She said: “There are a lot of politicians who say, ‘oh, it’s just not possible’… what they’re really telling you is, they just won’t fight for it.
“Well, healthcare is a basic human right and I will fight for basic human rights.”
On gun violence, Mr de Blasio said: “There’s something that sets me apart from all my colleagues running in this race and that is for the last 21 years I’ve been raising a black son in America.”
He said his son, Dante, has to use “special caution because there have been too many tragedies between our young men and our police”.
When asked how he’d win over voters worried about possible government overreach in climate-related restrictions, former Texas congressman Beto O’Rourke pledged to help communities including the debate host city Miami, an area “on the front lines of climate change today.”

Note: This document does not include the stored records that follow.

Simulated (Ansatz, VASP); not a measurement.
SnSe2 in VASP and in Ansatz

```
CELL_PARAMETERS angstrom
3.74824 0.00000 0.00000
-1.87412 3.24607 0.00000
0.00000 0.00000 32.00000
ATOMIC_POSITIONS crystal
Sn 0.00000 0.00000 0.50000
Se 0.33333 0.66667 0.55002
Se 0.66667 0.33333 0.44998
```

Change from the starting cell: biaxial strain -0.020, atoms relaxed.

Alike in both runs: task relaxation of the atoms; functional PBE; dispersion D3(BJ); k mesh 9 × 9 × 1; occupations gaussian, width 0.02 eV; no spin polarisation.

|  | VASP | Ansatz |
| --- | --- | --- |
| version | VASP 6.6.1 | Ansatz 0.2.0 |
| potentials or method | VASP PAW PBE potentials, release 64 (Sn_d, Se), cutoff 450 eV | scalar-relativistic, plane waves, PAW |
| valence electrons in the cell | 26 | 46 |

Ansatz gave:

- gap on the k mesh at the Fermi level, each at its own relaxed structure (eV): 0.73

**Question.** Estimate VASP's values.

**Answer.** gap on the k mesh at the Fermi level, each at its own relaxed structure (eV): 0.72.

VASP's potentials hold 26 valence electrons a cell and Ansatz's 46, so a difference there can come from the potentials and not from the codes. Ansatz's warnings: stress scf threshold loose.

He also took aim at immigration policies while showing off his fluency in Spanish, saying that a stable American democracy should “listen to all voices.
Taking a question in Spanish he answered it saying, “We are going to treat everyone with respect.”
But he came under attack from former Obama housing secretary Julian Castro over the separation of families and detention of migrants at the southern border.
Mr Castro said he would decriminalise border crossings by migrants, which he said had led to the separation of families. He challenged the others to support him.
Mr O’Rourke said that as a congressman he helped introduce a bill that would ensure that those who are seeking asylum and refuge in the United States would not be criminalised.
New Jersey Senator Cory Booker was also on stage and was the only the only candidate who did not raise his hand when asked whether he would sign back on to the 2015 Iran nuclear deal as it was originally negotiated under the Obama administration.
The Democrats also agreed with each other frequently, particularly when it came to Mr Trump. They criticised his economic policies, saying they had benefited the wealthy at the expense of working Americans, and calling his border policies heartless.
Also on stage were Minnesota Senator Amy Klobuchar; the only Latino in the race; Representatives Tulsi Gabbard and Tim Ryan; Washington state Governor Jay Inslee; and former congressman John Delaney.
All 10 participants in the first encounter had an opportunity to step out of the shadow cast by front-runners Joe Biden and US Senator Bernie Sanders, who are scheduled to take the stage on Thursday night with eight other contenders.